December 09, 2008, 10:52 AM — Gartner's public sector analyst Rishi Sood predicted recently that federal IT spending will drop by $4 billion in 2009, and that growth will not resume until 2012. This is a startling forecast, given that many had seen government as one of only a handful of segments that would enjoy continued growth in IT spending during the recession. If government IT spending decreases along with every other industry sector, then the tech business is indeed in trouble.
Sood dramatically revised earlier estimates, claiming that 2011 spending will be $9 billion less than what Gartner had earlier predicted. He said that there will still be opportunities for VARs and other solution providers, especially in the Veterans Administration, Homeland Security, and Health and Human Services, which have the largest civilian budgets.

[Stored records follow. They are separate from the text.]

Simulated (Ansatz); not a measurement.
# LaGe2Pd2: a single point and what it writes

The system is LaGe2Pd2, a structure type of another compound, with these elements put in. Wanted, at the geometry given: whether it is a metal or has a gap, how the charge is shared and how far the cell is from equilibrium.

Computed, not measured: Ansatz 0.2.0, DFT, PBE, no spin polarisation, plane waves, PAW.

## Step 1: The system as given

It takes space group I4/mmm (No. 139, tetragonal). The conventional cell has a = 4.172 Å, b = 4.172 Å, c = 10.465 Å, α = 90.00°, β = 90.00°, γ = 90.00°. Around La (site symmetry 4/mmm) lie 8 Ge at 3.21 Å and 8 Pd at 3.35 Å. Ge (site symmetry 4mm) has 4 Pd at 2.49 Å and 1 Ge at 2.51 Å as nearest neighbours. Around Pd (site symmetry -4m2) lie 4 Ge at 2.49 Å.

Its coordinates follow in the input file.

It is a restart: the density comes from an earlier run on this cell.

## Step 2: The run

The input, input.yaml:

I've seen research to the contrary however, and although I would expect slow growth, I disagree that spending will actually decrease in real dollar amounts. Even under conservative leadership, IT spending has increased as the Federal government continues to embrace modernization, something it has been doing since the E-Government Act of 2002. With a Democratic President and Congress, does anybody really expect spending on anything to decrease? Not likely. (Not that the Republicans were ever any more thrifty, mind you.) New economic stimulus legislation already being discussed would create massive public works projects, and these projects require a lot of IT to make them run. Defense spending ran high under the Bush administration, making Defense a huge portion of federal IT spending, but even under a less hawkish President, this isn't likely to go down by much, if at all. Today's war machine runs more on technology than it does bombs and bullets. And of course, analysts should not discount the impact of having a tech-savvy President who understands the value of IT projects.